S&P downgrades Ukio

  • 2008-08-27
  • By Mike Collier
VILNIUS - Rating agency Standard & Poor's said on August 26th that it had revised its outlook on Lithuanian AB Ukio Bankas to negative from stable.

At the same time, the 'BB' long-term ratings  and 'B' short-term ratings on the bank were affirmed.

The outlook revision on Ukio reflects what S&P believes is "the bank's  heightened credit risks arising from uncertain economic prospects in Lithuania where the bank operates."
"In addition to the deteriorating economic conditions, we believe that  Ukio's credit risks have increased because the bank has experienced very high  loan growth in the past 12 months in an untested operating environment that is  exposed to macroeconomic overheating," said Standard & Poor's credit analyst
Miguel Pintado.

"Standard & Poor's considers that Ukio is exposed to high credit risk through its loan portfolio growth of over 100% in the last 18 months. This is well above the overall Lithuanian market lending growth rate, and most of the loans are to the riskier small and midsize enterprises and  retail leasing sectors."
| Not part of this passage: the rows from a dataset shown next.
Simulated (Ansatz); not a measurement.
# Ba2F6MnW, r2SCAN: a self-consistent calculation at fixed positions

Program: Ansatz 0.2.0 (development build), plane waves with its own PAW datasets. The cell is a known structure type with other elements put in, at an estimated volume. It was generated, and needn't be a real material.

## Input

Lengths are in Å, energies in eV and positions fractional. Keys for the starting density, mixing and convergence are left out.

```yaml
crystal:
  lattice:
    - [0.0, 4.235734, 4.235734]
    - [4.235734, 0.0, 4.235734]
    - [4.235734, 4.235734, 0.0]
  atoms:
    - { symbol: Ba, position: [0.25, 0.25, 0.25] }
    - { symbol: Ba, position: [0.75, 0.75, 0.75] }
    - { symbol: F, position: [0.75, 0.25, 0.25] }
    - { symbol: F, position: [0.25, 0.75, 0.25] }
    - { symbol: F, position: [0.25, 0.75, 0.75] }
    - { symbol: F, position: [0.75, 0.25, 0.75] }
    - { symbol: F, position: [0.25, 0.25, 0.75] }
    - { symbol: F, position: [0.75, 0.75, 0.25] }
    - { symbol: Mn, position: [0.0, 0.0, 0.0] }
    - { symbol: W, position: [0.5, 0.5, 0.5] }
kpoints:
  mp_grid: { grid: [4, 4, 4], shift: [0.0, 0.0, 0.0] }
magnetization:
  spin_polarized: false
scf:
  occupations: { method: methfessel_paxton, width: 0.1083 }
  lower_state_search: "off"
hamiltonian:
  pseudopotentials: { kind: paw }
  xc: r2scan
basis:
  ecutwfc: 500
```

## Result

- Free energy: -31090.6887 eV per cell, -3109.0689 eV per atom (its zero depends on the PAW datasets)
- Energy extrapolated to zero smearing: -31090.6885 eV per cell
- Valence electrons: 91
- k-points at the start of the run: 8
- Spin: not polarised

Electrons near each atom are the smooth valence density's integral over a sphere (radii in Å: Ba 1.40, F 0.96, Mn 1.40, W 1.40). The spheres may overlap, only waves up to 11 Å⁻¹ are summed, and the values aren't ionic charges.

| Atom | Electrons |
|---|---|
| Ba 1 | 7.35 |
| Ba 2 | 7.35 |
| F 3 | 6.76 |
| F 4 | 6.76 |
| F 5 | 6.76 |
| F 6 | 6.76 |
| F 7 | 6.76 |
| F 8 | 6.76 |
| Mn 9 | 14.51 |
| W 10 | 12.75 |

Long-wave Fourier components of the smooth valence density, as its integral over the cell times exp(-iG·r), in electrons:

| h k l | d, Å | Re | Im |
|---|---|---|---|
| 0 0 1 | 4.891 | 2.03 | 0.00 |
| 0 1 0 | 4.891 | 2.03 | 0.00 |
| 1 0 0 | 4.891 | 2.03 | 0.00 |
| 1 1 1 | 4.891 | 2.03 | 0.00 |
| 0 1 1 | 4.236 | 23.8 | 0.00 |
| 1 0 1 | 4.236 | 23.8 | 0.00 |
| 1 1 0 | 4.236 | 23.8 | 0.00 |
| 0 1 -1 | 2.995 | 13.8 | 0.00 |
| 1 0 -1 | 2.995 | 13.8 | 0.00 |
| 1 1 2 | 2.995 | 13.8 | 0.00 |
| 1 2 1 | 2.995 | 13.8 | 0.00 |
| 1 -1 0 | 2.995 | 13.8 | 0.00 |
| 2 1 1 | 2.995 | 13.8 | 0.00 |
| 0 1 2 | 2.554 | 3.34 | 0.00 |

Although asset quality indicators remain at "relatively comfortable" levels, the first six months of 2008 have already seen a deterioration, with nonperforming loans increasing, S&P noted.

Standard & Poor's considers that Ukio is likely to face increased  pressure on its asset quality as the economic conditions in Lithuania  deteriorate. The outlook also factors in the expectation that Ukio will be  able to maintain its relatively good financial performance and garnering of  market shares in core business lines, while maintaining capital levels.
"The outlook could revert to stable if our concerns over the operating environment abate and the bank's asset quality proves resilient while it continues to deliver sustained profitability and strengthen its commercial and
financial position. Conversely, a weakening financial profile or operating environment, contributing to higher credit or market risks, could put downward pressure on the ratings," S&P said.